Several years ago Mother and Father built a very unique home on 45 acres of beautiful rolling hills and woods. Father passed away three years ago and Mother now solely owns the 45-acre parcel and home.

She enjoys the peaceful country view out her front window. However, the university adjacent to the property is very interested in acquiring the property for eventual future growth. Not surprisingly, Mother is concerned. She does not want a new dormitory filled with college students in her front yard. In fact, she enjoys the peace and protection of her lovely home in the wooded countryside. However, at age 80, she recognizes that eventually some planning will have to be accomplished.

After a thorough understanding of Mother’s needs and desires, a wonderful four part solution was suggested which incorporated an outright sale, a unitrust, a gift annuity and a gift of a remainder interest in a home. (See Case Study “Peace in the Countryside” for a full explanation.) This solution seemed like the perfect fit until Mother’s attorney, Paul Weiss, discovered that Mother had discussed selling the 45 acre family lot to Billy Joe Jackson, an adjacent landowner, for $2.5 million several months ago.


If the discussions between Mother and Billy Joe are deemed a prearranged sale, Paul stated that Mother’s four-part solution would surely crumble. What are the tax consequences if a prearranged sale is found? What are the rules governing prearranged sales?

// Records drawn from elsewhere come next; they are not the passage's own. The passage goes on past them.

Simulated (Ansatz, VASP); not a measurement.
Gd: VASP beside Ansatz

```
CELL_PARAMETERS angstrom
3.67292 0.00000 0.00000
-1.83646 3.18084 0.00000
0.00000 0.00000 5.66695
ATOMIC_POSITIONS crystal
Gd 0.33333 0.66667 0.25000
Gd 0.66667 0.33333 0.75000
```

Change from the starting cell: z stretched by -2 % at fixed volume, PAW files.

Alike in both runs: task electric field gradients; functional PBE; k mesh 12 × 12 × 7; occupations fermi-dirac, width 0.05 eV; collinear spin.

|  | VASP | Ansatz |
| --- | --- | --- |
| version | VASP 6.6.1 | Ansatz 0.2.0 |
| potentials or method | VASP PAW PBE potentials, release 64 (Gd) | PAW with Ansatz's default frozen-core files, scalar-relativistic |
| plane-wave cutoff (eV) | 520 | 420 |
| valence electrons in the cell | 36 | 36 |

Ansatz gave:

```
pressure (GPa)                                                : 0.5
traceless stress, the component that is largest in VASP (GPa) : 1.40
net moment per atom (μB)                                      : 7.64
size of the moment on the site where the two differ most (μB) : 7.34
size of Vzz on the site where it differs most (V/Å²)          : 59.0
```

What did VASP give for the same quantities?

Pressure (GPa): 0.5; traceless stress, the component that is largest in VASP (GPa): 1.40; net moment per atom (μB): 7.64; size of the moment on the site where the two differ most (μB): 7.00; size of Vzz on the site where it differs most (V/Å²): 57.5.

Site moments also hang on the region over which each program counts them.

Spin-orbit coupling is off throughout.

In general, in order to bypass capital gain, there cannot be a binding obligation to sell when appreciated property is transferred either outright to charity or to a charitable trust. See Ferguson v. Commissioner. Therefore, any contributed property must be transferred to the charity or to the trust with no legally binding obligation in existence. If there were such a legally binding obligation in existence, then the donor would not avoid the capital gain on the sale of the property. For instance, in Revenue Ruling 78-197, the Service treated the proceeds of a company’s redemption of stock as income to the donor if the donee is legally bound or can be compelled by the corporation to surrender the shares for redemption.

In this case, Mother and Billy Joe entered into discussions about the possible sale of the 45 acres for $2.5 million. At first blush, these facts do not sound promising. However, after further investigation, Paul discovered that Mother and Billy Joe did not enter into an oral or written contract for the sale of land. Further, Mother took no actions and made no statements under state law that would legally obligate her to sell the land to Billy Joe. Apparently, Mother was merely “testing the waters” of interested buyers. In fact, so long as there is no signed or oral binding agreement to sell, there may be prospective purchasers "waiting in the wings.”

As a result of Paul’s favorable findings, Mother proceeds safely ahead with her four-part solution. With her newfound liquidity, steady lifetime income and beautiful hillside views, Mother finds peace in the countryside (and her annual six figure income stream) very agreeable.